Seriously. I see weird people every day. I don't mean just weird, either. I mean weird. I've been pondering this and I think I've come to an Official Rationalization. Here we go...

  1. I live in the projects (in Chicago). Really. I live two blocks from the infamous Cabrini Green, and living near the biggest failed housing project ever really does something for the local social atmosphere. I live on the very edge of the projects, mind you, and that edge is opposite the edge of a wealthier part of town as well (in so many ways...). So I'm kind of trapped in this half-low-income half-yupped-out housing project. Of course, the low-income half is federally funded, and the yupped-half pays a higher price for their apartments (heh, units). I mean half only by number, not by physical space.
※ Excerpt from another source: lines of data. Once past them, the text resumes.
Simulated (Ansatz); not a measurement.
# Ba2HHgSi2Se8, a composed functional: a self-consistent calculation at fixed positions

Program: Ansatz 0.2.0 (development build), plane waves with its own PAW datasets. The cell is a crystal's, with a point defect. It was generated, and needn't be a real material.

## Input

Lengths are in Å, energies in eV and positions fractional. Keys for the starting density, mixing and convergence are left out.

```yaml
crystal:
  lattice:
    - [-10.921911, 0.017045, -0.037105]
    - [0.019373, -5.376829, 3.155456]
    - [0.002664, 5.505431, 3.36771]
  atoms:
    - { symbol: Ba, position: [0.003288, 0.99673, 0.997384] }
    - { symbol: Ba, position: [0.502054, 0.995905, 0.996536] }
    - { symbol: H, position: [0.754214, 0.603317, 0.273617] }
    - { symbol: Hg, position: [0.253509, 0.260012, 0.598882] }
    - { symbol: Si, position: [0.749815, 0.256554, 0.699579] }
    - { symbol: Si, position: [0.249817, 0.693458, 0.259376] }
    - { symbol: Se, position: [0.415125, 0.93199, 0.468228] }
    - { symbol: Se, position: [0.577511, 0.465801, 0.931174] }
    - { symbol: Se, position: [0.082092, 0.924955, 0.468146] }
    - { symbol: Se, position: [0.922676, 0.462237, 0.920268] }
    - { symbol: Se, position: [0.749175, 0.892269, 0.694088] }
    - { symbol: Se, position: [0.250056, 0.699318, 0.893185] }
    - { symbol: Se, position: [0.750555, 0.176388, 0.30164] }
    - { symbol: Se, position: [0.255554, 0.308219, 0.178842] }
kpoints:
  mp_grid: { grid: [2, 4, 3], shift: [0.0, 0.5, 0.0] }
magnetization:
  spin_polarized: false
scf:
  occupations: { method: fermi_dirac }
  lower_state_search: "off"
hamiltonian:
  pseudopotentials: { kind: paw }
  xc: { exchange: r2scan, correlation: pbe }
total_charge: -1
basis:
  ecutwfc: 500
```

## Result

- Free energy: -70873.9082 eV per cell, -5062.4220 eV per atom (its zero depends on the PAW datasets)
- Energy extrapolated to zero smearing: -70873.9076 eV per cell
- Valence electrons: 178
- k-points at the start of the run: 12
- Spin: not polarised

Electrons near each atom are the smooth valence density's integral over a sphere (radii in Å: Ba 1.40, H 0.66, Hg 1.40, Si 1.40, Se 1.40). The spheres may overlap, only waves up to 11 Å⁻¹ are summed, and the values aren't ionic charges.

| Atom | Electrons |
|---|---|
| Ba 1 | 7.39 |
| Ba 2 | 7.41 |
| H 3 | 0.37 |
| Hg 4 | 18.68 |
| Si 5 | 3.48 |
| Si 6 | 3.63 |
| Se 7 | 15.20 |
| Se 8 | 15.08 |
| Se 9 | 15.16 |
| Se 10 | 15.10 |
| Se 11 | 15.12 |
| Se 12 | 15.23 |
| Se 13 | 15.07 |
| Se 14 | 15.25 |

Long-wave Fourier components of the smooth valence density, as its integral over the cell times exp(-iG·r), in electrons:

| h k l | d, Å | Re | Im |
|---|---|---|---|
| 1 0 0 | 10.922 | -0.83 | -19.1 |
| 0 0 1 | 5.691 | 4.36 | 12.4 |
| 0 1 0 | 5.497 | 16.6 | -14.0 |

    Having severely failed projects nearby means people from those projects are around; they work at the grocery stores and drive the buses, they wander the streets, they drive to work, they ask if anyone has a transfer for the bus they don't need, they are normal, they are not normal. The not normal people are the ones I see. They appear as couples YELLING at each other in the street; they appear as people walking very fast while looking straight up; they appear as late-night "business"folk, asking if you are looking for a "good time". Higher area concentration due to area-related social situations.

  2. Take the number of people in Taylorville (an average dirtbag town with some seriously fucked-up local politics). Now, from that random sample (12,000) find the number of freaks. I would say about 2,000. That's a bunch of freaks for a 3 mile wide town.

    I never saw many freaks in Taylorville; most that I did see were my best friends. You see, being a freak in Taylorville is much easier than being a freak in Chicago. Why? The degree of freakiness is more intense when spread among more people. Compared to the "normal" people of Taylorville, I am totally weird. However, when I moved to Chicago, I moved much farther down the weird scale towards "normal." This brings up to...

    ...the Normal/Freak ratio. Let's say there is a set ratio of normal to freaky people in any place that can be basically determined by population (I'm generalizing here; note the word rationalization). Ok. Population of "normal" Taylorville over estimated number of freaks determined solely by me: 6/1. Yeah. I don't remember the population of Chicago (rationalization). Let me go check...Population of Chicago in 1990 was 3,000,000. Ok, let's leave it at that. Chicago's number of freaks...500,000. Woo.

    Chicago's pretty big. But I do live in a hot area. Who knows?

  3. When it comes to the celestial handing out of luck, I was four MONTHS late. I got the leftovers that Willy Nelson forgot.